Yep. It’s why I like Brody so much as a character. He doesn’t shirk responsibility but he’s also not a grandstander. A lot of people want him to punch out the mayor or some such after Brad’s kid almost dies, but instead he just pushes the mayor to do the right thing.
I lived in a summer resort community once. The locals knew that if they had been so callous that they wanted to leave the beaches open when a shark was eating people, the vacationing public would have hated them. It would have morphed into a big press scandal that would have gotten out of control.
I would rate it as the greatest movie monologue of all time. It's the moment when you realise that this film isn't just some dumb "creature feature" but rather a modern retelling of Moby Dick with Quint as Ahab and a Great White shark as his white whale.
Every reactor I've seen who has watched this movie has been utterly spooked by Quint's Indianapolis story. Even today, nearly 50 years after the movie came out, I still get chills hearing Quint's monologue.
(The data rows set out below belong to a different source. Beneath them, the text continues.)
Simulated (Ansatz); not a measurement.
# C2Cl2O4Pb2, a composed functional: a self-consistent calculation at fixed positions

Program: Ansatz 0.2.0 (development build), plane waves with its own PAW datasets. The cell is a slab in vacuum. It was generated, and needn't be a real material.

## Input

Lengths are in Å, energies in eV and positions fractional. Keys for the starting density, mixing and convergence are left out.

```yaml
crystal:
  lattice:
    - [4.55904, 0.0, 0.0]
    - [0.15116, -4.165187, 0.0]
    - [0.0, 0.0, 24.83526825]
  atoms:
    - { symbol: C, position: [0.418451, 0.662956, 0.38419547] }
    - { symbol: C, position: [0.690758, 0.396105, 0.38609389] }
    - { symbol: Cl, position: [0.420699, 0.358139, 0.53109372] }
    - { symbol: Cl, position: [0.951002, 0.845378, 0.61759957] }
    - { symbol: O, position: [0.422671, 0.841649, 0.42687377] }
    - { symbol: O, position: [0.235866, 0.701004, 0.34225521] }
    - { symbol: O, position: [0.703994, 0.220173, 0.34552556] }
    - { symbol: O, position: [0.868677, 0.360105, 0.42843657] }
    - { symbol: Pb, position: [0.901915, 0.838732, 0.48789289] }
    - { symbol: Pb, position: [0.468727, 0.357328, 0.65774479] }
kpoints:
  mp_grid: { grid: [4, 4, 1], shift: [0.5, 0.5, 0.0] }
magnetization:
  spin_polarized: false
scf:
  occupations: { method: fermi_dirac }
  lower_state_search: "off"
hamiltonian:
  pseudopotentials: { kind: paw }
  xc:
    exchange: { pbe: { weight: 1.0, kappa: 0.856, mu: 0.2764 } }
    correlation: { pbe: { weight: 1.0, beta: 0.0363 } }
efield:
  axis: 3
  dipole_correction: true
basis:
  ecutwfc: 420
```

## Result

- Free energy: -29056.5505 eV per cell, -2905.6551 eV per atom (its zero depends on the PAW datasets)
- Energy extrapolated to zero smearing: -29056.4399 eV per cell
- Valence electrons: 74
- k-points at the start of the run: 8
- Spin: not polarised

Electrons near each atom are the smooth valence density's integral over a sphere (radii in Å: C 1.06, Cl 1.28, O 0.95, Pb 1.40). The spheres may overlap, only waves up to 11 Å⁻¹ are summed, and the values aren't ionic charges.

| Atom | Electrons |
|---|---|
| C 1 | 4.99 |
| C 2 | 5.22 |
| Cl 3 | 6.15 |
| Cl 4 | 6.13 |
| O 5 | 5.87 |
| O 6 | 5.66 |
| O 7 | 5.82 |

9:08 The shark went for the kid on the raft, cuz in the shark's mind, the raft makes the kid look like a bigger sea animal compared to other kids. The shark doesn't know it's a raft.
@@michaeldavid6284Both of you are wrong. The Kitner kid was attacked because it was in the script and Bruce, the shark, wanted to do sequels.😅 Actually there were 3 sharks.
rafts, surfboards etc with splashing limbs look like seals and big fish to sharks from underneath. sharks don't see colour well at all, mostly seeing in black and white to grey so from underneath it just looks like a distressed seal or something (a grey splashing mass with a chunk rounded middle). wearing certain colours can help because they are able to see contrast quite well even if they can't really distinguish the actual colour at low lightlevels
The scene when they are examining Ben Gardner’s beat-up fishing boat, and Hooper pulls a shark tooth the size of a shot glass out of the hole in the hull -- just as Ben Gardner’s mutilated head suddenly appears -- is one of the greatest jump-scares of all time!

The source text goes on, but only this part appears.